The German firm Motorenfabrik Oberursel A.G., which specialized in producing automobiles and railway locomotives, began designing aircraft engines on the eve of WWI for the aviation industry which was developing quickly at the beginning of the Twentieth Century.



In 1908 the company bought a license to produce the French Gnome engine, and five years later for another famous French engine, the Le Rhone 9C. Once the conflict had begun, the orders from the military for aviation engines mushroomed and by 1915 Motorenfabrik Oberursel A.G. was making a variety of types of rotary engine.

The most successful of them was the Oberursel UR II, which was really a copy of the French Le Rhone 9J. Taking into consideration that the principal German water-cooled engine the Mercedes D III was being produced in insufficient quantity, the Motorenfabrik Oberursel's engine production was essential for the military, especially when that specific engine was the most successful of all rotary engines.

The most famous airplane of the Great War, the Fokker Dr.I, had this very engine; and it was with no small thanks to the UR.II that the Dr.1 displayed a dogfighting ability to match the airplanes of the enemy.

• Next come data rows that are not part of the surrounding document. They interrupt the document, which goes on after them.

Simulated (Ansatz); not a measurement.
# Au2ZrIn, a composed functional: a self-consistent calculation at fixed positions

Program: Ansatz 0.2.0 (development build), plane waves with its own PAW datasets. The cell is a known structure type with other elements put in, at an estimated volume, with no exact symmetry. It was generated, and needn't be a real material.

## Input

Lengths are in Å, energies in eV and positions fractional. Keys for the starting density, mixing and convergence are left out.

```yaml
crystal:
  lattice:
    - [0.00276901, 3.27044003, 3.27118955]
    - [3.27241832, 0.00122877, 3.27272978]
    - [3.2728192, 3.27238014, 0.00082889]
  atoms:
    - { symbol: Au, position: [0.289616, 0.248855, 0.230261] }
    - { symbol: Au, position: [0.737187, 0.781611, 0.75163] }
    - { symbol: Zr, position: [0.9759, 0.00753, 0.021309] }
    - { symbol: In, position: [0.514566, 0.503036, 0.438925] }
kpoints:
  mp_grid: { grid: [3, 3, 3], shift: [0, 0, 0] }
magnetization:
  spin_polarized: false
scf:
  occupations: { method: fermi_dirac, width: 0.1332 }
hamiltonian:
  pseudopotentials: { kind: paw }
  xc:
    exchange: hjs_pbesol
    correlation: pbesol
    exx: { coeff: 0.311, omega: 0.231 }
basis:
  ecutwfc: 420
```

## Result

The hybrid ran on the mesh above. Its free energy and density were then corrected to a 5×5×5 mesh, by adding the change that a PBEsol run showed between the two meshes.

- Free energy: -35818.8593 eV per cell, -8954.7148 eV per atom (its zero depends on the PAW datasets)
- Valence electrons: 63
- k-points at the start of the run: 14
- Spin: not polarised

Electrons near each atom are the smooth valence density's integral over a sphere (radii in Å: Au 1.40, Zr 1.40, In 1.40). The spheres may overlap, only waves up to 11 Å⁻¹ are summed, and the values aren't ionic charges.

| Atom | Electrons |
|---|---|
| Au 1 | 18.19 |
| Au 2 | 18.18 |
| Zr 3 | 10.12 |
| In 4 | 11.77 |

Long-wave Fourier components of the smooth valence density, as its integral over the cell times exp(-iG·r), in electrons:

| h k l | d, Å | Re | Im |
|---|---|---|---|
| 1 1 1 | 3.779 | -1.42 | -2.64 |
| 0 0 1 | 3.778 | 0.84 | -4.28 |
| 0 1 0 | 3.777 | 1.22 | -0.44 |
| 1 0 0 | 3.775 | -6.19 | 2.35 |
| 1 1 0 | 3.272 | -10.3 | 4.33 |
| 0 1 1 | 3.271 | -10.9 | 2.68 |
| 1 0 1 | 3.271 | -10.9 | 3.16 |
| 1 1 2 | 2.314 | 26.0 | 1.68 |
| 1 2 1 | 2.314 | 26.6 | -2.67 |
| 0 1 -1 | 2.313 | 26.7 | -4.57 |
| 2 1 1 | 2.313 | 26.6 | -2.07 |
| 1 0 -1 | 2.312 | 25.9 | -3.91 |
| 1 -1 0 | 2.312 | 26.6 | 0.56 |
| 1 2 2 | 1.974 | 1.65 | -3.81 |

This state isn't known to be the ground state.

In 1917 Germany's military leadership expressed their intention to change the aviation scene completely, for airplanes solely with water-cooled engines. This was in no small part connected with the reliable operation of 'temperamental' rotary engines, which required only castor oil; there was a constant lack of it, and mineral substitutes affected the smooth running of the engine highly adversely.

Nevertheless, in the summer of 1918, the UR.II was installed in theFokker D.VIII. The light weight and aerodynamic cleanliness of the D.VIII allowed it to achieve excellent performance even with the outdated UR.II.